On March 18, 2011 we were driving from Monterrey, Nuevo Leon on Hwy 57, when we saw the smoke ahead. We saw a narco convoy and first responders but as in many other incidents of violence, the fire department were warned not to intervene. Residents flooded the emergency center with pleas for help, but help never arrived.
We decided to turn around and go through Tamaulipas and up through Texas and across to Del Rio and into Mexico that way.
I was scared far more than I ever had been while in Mexico, yet strangely residents didn’t share the same level of fear as I. For example, on the second day we had a function at a school in Piedras Negras but traveling there was dangerous. I didn’t want us to go. My staff said in the daytime it would be ok. They went, I didn’t. They teased me for being afraid, I scolded them for their lack of fear.

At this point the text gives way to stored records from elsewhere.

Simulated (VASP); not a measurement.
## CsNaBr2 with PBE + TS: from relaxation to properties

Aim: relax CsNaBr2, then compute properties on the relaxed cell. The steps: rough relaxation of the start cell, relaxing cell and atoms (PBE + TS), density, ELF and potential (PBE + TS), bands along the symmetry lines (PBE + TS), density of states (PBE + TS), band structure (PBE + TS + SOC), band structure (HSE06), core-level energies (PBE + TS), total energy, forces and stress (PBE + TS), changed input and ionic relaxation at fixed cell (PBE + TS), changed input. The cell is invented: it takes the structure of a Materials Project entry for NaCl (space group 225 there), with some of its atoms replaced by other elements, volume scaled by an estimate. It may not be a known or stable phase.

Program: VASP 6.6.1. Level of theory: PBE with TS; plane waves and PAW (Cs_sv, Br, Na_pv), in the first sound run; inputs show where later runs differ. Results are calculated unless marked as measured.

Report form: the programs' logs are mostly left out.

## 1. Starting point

In 2010 Tamaulipas became a blackout narco news state. Coahuila was even a blackout state even prior to 2010. In 2010 the SDR tuitero (Twitter) movement began with #ReynosaFollow leading the way. This movement filled the vacuum created by the conventional blackout media. By using social media, these warriors were able to send out warnings and reports of situations at risk in Tamaulipas, and joining states such as Coahuila, of narco roadblocks, shoot-outs, and other dangerous situations. This was a very perilous endeavor that cost the lives of Tamaulipas bloggers, some decapitated, hanged, and one, a doctor, abducted, made to “confess” on her twitter account and killed.
These brave citizen reporters have saved countless of lives. One of our reporters at BB joined the group in Tamaulipas who created a manifesto that was published to the world. The word and warnings on the street became news of information on social media.
And this was how we were able to receive any reports of what was happening in Allende.
We have had the best ongoing coverage anywhere. During the massacre, residents from Allende and Piedras Negras wrote to BB giving their accounts.
We covered the trial of the Zetas in Texas that allowed us direct reporting in court, especially when Cuellar took the stand.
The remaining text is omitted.